After studying briefly with de Falla’s teachers in Madrid, Turina hoped to establish himself as a composer by writing zarzuelas (a theatrical medium akin to a light opera, which was very popular in Spain at the time). Neither of the two works that he completed achieved much success, so he decided to move to Paris for better training. He enrolled at the Schola Cantorum, where he studied under Vincent D’Indy. While in Paris he met Debussy and Ravel (whose music influenced his own style somewhat) and became good friends with Isaac Albeniz, probably the most eminent Spanish composer of the time.

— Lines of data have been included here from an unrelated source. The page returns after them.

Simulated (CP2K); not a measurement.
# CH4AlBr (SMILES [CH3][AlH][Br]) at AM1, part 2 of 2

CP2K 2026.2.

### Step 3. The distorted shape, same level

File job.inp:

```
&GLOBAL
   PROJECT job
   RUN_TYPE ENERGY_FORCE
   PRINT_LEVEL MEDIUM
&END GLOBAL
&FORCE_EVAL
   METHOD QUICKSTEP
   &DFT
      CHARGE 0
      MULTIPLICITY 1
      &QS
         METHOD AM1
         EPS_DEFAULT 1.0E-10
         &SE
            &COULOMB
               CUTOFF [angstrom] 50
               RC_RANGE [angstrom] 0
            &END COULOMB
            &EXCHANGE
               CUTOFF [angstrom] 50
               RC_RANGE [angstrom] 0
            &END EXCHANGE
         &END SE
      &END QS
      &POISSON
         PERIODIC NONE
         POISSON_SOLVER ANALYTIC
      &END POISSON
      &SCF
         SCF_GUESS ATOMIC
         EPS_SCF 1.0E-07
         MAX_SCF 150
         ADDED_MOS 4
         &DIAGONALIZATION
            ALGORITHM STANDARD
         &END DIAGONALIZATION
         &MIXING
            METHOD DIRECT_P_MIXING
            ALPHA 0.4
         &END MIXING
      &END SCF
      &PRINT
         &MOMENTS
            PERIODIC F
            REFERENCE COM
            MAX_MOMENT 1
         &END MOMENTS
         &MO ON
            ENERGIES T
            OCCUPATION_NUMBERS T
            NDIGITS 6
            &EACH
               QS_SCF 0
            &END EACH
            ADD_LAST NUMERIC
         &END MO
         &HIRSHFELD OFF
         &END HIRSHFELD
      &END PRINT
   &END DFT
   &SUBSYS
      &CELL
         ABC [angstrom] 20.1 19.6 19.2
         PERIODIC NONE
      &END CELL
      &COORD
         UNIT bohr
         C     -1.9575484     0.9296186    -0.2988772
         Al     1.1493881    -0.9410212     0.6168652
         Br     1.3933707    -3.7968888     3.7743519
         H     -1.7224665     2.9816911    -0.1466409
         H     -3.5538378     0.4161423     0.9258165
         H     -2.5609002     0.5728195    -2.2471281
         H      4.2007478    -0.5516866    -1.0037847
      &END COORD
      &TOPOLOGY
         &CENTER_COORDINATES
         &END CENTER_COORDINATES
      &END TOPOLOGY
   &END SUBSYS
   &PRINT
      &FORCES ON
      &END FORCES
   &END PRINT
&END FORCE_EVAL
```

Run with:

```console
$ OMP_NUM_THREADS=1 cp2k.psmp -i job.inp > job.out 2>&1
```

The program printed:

Turina (along with De Falla, Albeniz and Enrique Granados) became one of four major Spanish composers of the early twentieth century whose developments led to the characteristic orchestral sound that we currently identify as “Spanish classical music.” Prior to these greats, the few orchestral works of Spanish composers reflected European music of the Classical or Romantic eras. Of the four, Turina remained closest to the European tradition, composing a symphony and several major works for full orchestra.

The tone poem La Procession del Rocio (literally, the procession of the dew,) was the work that catapulted Joaquin Turina to success. Its debut performance in Madrid in 1913 was received so well that he decided to return to Spain, where he rose to the top of the Spanish musical world, eventually becoming Professor of Composition at the Madrid Royal Conservatory.

La Procession is divided into two distinct sections. It opens with a depiction of the celebration honoring the Virgin Maria in Triana (a colorful neighborhood in Seville), which features stylized gypsy dances and a general mood of festivity. This leads, without break, into the procession itself. Here the character of the music changes. As the procession moves slowly through the streets, the sound of bells, the tap of drums and strains of church music reflect the solemnity of its religious origin. Finally, the music grows to a brilliant climax, including themes derived from the opening fanfare, along with a brief quotation from the Spanish national anthem.


Dance Suite

Bela Bartok (1881 – 1945) 

 Bela Bartok is arguably the utmost Hungarian composer, certainly the greatest after Franz Liszt, and among the most prominent of the twentieth century anywhere. Born in the Romanian territory of Hungary, he was a musical prodigy who debuted on piano at age eleven – to great public acclaim – and began seriously composing while in his early teens. He was admitted to both the Vienna Conservatory and the Budapest Academy (who competed vigorously with each other to attract him). He chose Budapest rather than Vienna, the most important musical center of his day, out of allegiance to his Hungarian ethnic heritage. There he became a virtuoso pianist, by which he supported himself off-and-on for most of his life.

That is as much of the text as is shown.